When asked how many points a sermon should have, my colleague, Michael Rogness, is fond of saying, “At least one.”
In fact, one is just the right number of points for a sermon. Attempting to incorporate everything one knows about a text into one sermon compromises a sermon’s focus and clarity.
If one imagines sermon preparation as discovery, development, design and delivery, the second task–development–is working with multiple ideas long enough to figure out which ones to let go. There is no way around this: good sermons require work that will never be reflected in them. To know which ideas to let go and which to design a sermon around, the preacher has to develop a few insights further than they are developed at the end of the discovery process and then let all but one of them go.
For example, imagine working with Matthew 8:23-27, the story of Jesus stilling a storm as panicked disciples look on. In the discovery part of your work, let’s say you asked, “Where is the trouble in this text?” and you came up with two answers:
1.In the midst of the storm, Jesus is asleep instead of helping.
2.In the midst of the storm, the disciples have “little faith.”
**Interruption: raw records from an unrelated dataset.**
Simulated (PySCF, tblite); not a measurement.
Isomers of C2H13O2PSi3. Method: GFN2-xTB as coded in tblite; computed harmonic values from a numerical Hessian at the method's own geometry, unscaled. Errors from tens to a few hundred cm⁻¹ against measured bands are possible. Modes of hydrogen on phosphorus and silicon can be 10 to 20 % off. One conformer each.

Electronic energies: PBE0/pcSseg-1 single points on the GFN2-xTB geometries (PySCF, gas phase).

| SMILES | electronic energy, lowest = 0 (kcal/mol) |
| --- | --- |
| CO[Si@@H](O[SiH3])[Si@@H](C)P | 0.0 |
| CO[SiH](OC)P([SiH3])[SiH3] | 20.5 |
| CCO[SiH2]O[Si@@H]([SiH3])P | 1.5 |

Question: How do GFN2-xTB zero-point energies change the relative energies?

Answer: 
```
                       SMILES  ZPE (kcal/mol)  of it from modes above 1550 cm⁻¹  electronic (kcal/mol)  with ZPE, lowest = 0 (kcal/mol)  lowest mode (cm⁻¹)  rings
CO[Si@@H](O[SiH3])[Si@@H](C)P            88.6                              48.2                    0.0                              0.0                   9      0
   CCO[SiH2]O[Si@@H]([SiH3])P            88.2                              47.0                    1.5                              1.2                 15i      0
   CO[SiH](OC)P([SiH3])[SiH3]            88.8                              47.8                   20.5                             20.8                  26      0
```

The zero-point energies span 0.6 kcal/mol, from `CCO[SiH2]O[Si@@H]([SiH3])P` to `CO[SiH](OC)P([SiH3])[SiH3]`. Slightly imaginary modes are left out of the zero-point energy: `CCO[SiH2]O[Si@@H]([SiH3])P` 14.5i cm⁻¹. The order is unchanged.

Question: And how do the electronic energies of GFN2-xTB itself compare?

Either of these insights could be the beginning of a textual sermon. Trying to develop both of them in one sermon puts your hearers in the position of being (1) annoyed with the sleeping of Jesus (as the disciples are) while also being (2) annoyed with the little faith of the disciples (as Jesus is). While it might be possible to pull this off, most of us who attempt it would leave hearers asking, “Who am I supposed to identify with?” or just, “huh?” The discovery process has left us with the seeds of two sermons, rather than one. To figure out which sermon to preach, look for bad news and good news connected to each discovery.
Why bad news and good news? Generally Christians agree that the world is not as God created it to be and that in Christ, God has made things better, the full extent of which is yet to be revealed. Because we believe this, we can find bad news and good news in almost any biblical text. That is, in the Bible we see documentation of how the world is not as it should be, and we see news of God’s work to redeem that broken world. In sermon development, we pose very big questions to individual texts. What is the nature of the world’s brokenness in this text? What is evidence of renewed wholeness?
In Matthew 8, the first point of narrative conflict or trouble we discovered is that Jesus is asleep when the disciples need him. The text is a window on God’s apparent inattention to humanity’s plight. With the psalmist, we wonder, “How long, O Lord?” A sermon that starts here might ask, “Do you ever pray and wonder if anyone is listening? You’re knocking on the door and feel forced to conclude: lights on, nobody home.” In Holy the Firm, Annie Dillard relates hearing a minister interrupt himself during the prayer of the church to blurt out, “Lord, we bring these same petitions to you every week.”1 It is true. We want a more peaceful world, a more equitable economy, even just a calmer temper with our loved ones. We pray. Jesus snores.
In the text, of course, Jesus also wakes up. The bad news is that he is sleeping. The good news is that he is only sleeping; he wakes up and rebukes the storm. The disciples discover he was with them all along and is able to keep them from harm. The text reveals a God who is really present for good even though it often appears that God is absent.
A different sermon could focus on the indictment of Jesus about the disciples: they have little faith. The preacher could start by wishing the disciples–or present day hearers of the text–had more faith. In spite of experiences of God’s care, when life becomes hard or frightening we move quickly to doubt and fear. Take the disciples for example. They had been right beside Jesus, watching as he healed Peter’s mother-in-law and dozens more. Now, in the boat during a storm, these followers of Jesus are sure they are dying, and they are even more sure Jesus doesn’t care about it. When he wakes up and sees them, their “little faith” shows all too clearly on their panicked faces. He comments on it, and then he does something to change it, something that only he can do to inspire great faith: he calms the wind and the waves.
Here the bad news is little faith. The text’s answer to “little faith”–the good news–is that Jesus doesn’t need great faith from the disciples to be able to save them. He just saves them.
A good development process will help a preacher know what not to include in a sermon. To tease apart the multiple sermon ideas you have in your notes on a text, explore what each of your discoveries implies about the problem addressed by the text and the solution offered by the text. Then focus on statements of bad news and good news that are related to each other. Do not be afraid to leave really good material behind at this point. As you develop a few ideas, it will usually become clear which one has the most potential to speak to the time, place and people that the sermon is to address. Let the rest go. Go on to the design phase where you will work on how exactly to craft the one sermon you will preach.
1 Annie Dillard, Holy the Firm (New York: Harper and Row, 1977), 58.
This is the second in a series of four articles about the four Ds of sermon preparation: discovery, development, design and delivery.